Saturday, October 15, 2011

Better Government Management Through Lame Video Games

Or as it's otherwise known, Herman Cain's 999 Plan.

Long before Cain was running for president and getting attention for his 999 plan, the residents of SimCity 4 -- which was released in 2003 -- were living under a system where the default tax rate was 9 percent for commercial taxes, 9 percent for industrial taxes and 9 percent for residential taxes.
Now this may just be a really, really, really freaky coincidence, but if you can compare Cain's cockamamie tax reform plan to something in an eight year old video game, something is amiss. And this doesn't even touch on the subject of how ridiculous the plan actually is. And when Cain is asked specific questions on aspects of his plan, like how the 100% deduction would work for businesses that buy American designed products but are assembled out of the country and contain parts made elsewhere, he'll give answers like, "I have no idea." No idea? Herman Cain has no idea how his plan would work? He's shouting "9-9-9" from the mountaintops any chance he gets, but he doesn't even know how it works.

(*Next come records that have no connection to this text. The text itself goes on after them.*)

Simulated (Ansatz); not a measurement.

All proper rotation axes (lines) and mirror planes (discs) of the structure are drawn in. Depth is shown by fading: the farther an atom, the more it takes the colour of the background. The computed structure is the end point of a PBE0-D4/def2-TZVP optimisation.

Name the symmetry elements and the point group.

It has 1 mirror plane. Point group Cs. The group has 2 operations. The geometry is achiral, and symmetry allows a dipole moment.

When you crunch the numbers, it's just another in a long line of Republican tax reform plans that increase taxes for middle class and working poor families while cutting taxes for the top income earners. And by "top" I don't mean breaking six figures. I mean millionaires.

1 comment:

NowhereMan said...

Even funnier is how the stupid republicans cheer for it like they understand it-they hate nuance.In the Bloomberg debate he was told that they crunched numbers but they don't add up.All he had to say was that he disagreed with their assessment and the crowd went wild!